Blum’s narrative differs from Herzog’s in three ways: it reads like a group narrative; it presents a picture of American-Sherpa interaction; it offers insight into the climbers’ emotions. Blum’s account of the ascent does not revolve around her, rather it revolves around the people around her. The people—her fellow climbers—were what made the trip worthwhile. Blum paints a vivid picture of her climbing companions and included excerpts from her peers’ journals throughout the book, so the reader can get inside their heads in addition to Blum’s. Blum also presents a fuller picture of American-Sherpa interaction compared to Herzog, detailing her team’s reactions to the Sherpas’ demands and vice versa. It’s possible that Herzog didn’t have much to report in the way of interesting Sherpa interactions, but I doubt it. Blum writes about the Sherpas’ way of life and honoring the gods, and I wonder why these details are missing from Herzog’s narrative. Another thing I found missing from Herzog’s narrative after reading Blum’s is vulnerability. Blum writes about her interactions with the climbing team through which the women reveal their feelings and emotions surrounding the climb. When discussing the ascent, one of the women reveals, “Though sometimes I still don’t feel like I’m a good enough climber to be here. And I’m terrified of the avalanches” (p. 107). The women climb from a place of emotion and at times, self-doubt.
To answer the question I previously posed—about why certain details present in Blum’s narrative are missing from Herzog’s—it is clear to me now that the answer is in the fact that Blum and Herzog climbed for different reasons. Therefore, their stories look different. Herzog climbed for France, while Blum, who does not convey the same imperialistic mindset as Herzog, climbed not for America, but for women, especially those she brought with her on the climb. Blum’s team is not only a means to an end (reaching the summit), but also an end in itself. Blum writes, “Although Annapurna loomed large and cold outside, the sharing of experiences and growing understanding within would help unite us into a team that could face the challenge” (p. 95). Uniting the team is more important to Blum than reaching the top herself, and she is also concerned with uniting women writ large. A member of Dartmouth women’s rowing crew once told Blum: “Your book explained why we row—the hard work and the satisfaction of pulling together. Every time we see the name Annapurna on our boat, we are reminded of what your team did and the extraordinary things we can do when we push ourselves and each other to and beyond our limits” (p. ix).
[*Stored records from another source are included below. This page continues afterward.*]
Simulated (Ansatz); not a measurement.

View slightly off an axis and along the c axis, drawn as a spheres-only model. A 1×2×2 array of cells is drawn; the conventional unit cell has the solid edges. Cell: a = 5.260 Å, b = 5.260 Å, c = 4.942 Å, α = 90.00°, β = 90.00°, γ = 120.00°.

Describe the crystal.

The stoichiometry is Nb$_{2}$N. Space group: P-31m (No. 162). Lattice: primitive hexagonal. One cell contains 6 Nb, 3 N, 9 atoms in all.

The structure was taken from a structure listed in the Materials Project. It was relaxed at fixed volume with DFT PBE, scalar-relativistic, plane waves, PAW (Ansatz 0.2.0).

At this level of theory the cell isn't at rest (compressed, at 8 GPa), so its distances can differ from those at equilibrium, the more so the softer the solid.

Satisfaction. That’s what stands out to me in this quote and Blum’s narrative. Blum climbed for the satisfaction of accomplishing something as a team, while Herzog climbed to conquer. Blum writes, “You never conquer a mountain. You stand on the summit a few moments, then the wind blows your footprints away.” The moment fades, but the relationships endure. Like the crew team member and the geese flying over the summit, Blum draws satisfaction from relationships bound by hardship. Speaking of the geese, Blum writes, “I bet they’re doing it for the fun of it” (p. 188).